To put this into some perspective, this figure is equal to 230 million porn photographs and more traffic than travels through the entire internet’s backbone network per second.
Technical University of Denmark Asbjørn Arvad Jørgensen used a photonic chip to divide a stream of data into thousands of separate channels and transmit them all at once over 7.9 kilometres.
First, the team split the data stream into 37 sections, each of which was sent down a separate core of the fibre-optic cable. Next, each of these channels was split into 223 data chunks that existed in individual slices of the electromagnetic spectrum. This “frequency comb” of equidistant spikes of light across the spectrum allowed data to be transmitted in different colours at the same time without interfering with each other, massively increasing the capacity of each core.
The record for data transfer rates has been 10.66 petabits per second but this has only been achieved before using bulky equipment. This is a record for transmission using a single computer chip as a light source.
It paves the way for simple, single chips that can send vastly more data than existing models, slashing energy costs and increasing bandwidth. In fact there is not a computer in the world which can supply or receive this much information so quickly.

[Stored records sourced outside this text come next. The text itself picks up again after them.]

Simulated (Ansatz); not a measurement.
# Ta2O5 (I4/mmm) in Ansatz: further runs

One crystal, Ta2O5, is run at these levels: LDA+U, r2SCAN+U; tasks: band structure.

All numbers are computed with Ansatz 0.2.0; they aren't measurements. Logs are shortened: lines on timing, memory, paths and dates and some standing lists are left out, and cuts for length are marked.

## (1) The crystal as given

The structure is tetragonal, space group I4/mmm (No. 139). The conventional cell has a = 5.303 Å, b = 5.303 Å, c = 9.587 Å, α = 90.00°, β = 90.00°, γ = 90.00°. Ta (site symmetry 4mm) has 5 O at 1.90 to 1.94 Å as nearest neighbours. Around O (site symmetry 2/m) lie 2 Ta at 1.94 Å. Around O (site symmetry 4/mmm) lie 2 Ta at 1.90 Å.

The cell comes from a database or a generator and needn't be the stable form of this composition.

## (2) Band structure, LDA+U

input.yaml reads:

“The average internet traffic in the world is about a petabit per second. What we transmit is double that. It’s an incredibly large amount of data that we’re sending through, essentially, less than a square millimetre [of cable]. It just goes to show that we can go so much further than we are today with internet connections,” he said.
The chip needs a single laser, shining continuously, which is split into many frequencies, as well as separate devices to encode data into each of the output streams. But Jørgensen says these could be integrated onto the chip itself, making the entire apparatus the size of a matchbox.